Arts & Culture

‘Comedy Tonight’: Musical transports crowds to Rome

Courtesans, slaves, plebeians sing, dance to Sondheim in night of sexual debauchery

By
Staff Writer
Friday, April 10, 2015

Light, punny and packed with satire, “A Funny Thing Happened on the Way to the Forum” presented by Brown University Gilbert and Sullivan is sure to send audience members home chuckling. Directed by Paul Martino ’17, the musical features a comically absurd plot, a lively set and talented actors.

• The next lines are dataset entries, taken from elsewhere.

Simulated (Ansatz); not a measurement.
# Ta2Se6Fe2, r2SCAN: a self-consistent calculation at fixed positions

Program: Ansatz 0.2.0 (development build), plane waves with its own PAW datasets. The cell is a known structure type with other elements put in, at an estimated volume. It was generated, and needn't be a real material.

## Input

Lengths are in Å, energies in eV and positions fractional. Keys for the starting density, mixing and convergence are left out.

Set in ancient Rome, the musical displays distinct aspects of contemporary humor, as well as a number of pop culture references. The director’s inspiration for the adapted play — with the music and lyrics by Stephen Sondheim and the script by Burt Shevelove and Larry Gelbart — came from a form of theater known as “commedia dell’arte,” which loosely translates to “the comedy of craft,” Martino said. The improvisation of this form of theater “allows for such a huge diversity of ideas, which let the characters evolve both verbally and physically,” said Assistant Director Ani Mack ’17. 

The play opens with a lively song, “Comedy Tonight,” performed by the entire cast. The audience is welcomed by the cacophonous, yet strangely appealing, clash of bright and gaudy costumes and set pieces, made to depict a three-house neighborhood in ancient Rome. The rampant use of slapstick humor throughout the opening immediately makes it clear that the audience is in for two hours of vaudeville-reminiscent comedy.

The musical tells the story of Pseudolus, a slave plotting to gain her freedom by helping her master, Hero, win the hand of Philia, a courtesan in the House of Marcus Lycus. But Pseudolus is hindered from achieving her goal by a streak of comical obstacles. In the events that follow, audience members are greeted by a number of elements characteristic of plays of this type: farces, puns, heavy satire and mistaken identities. They also encounter eclectic characters such as Hysterium, the head slave who is under strict orders from Hero’s parents to “keep (Hero) away from the other sex,” and Miles Gloriosus, a captain to whom Philia is already betrothed. The hilarity of the play peaks during the final scene, in which Pseudolus’ plan is about to fall apart at the seams and the disguised characters are revealed.

Anna Stacy ’17, who plays Pseudolus, gives an evocative performance throughout the musical and steals the show with her nuanced facial expressions and unbounded energy. Ross Hegtvedt ’15 also stands out as Hysterium by drawing out the high-strung and distressed personality of the character.

The directors add a twist to the musical by casting a woman as Pseudolus, who was originally written as a man, and by featuring one of Marcus Lycus’ courtesans as a drag queen. In doing so, they deftly bring to the audience’s attention problematic issues like female objectification and homophobia, which were rampant in many works produced in the mid-20th century.

“We chose the show knowing that it would be difficult to present in this environment,” said Martino, “but I think we did a good job of modernizing it and making it more ‘Brown,’” he added. 

The musical also employs tasteful exaggeration in the dialogue, set pieces and costumes alluding to such problematic issues: The house of Marcus Lycus includes a “peephole” through which the neighbors sneak glimpses of the courtesans, and Marcus Lycus, played by Advik Iyer Guha ’16, swaggers through the set with a Hugh Hefner-like silk robe and walking stick, speaking with a hilarious drawl throughout the musical.

The orchestra, directed by Jeff Ball ’17, plays cheery tunes that add an aspect of playfulness to the entire musical and emphasize the ridiculousness of the chaotic final scene. But the musicians often lag behind the actors, especially during the faster songs in the production.

“I hope the audience walks away from the musical feeling completely cathartic,” Martino said, adding that he also wants the audience to realize how different comedy in the mid-20th century was. “Satire is so powerful. It takes horrible beliefs that people have and makes them funny. But it has that double-edged sword in that you feel motivated to change that,” Mack said.

“A Funny Thing Happened on the Way the Forum” opens tonight in Alumnae Hall Auditorium at 8 p.m. Performances are scheduled for Saturday at 2 p.m. and 8 p.m. and Sunday at 3 p.m. Admission is free.

  • Martin Murphy

    It’s funny that someone felt that this particular show needed to be made more “Brown”. The co-author of the script – Burt Shevelove ’37 – co-founded Brownbrokers in 1935.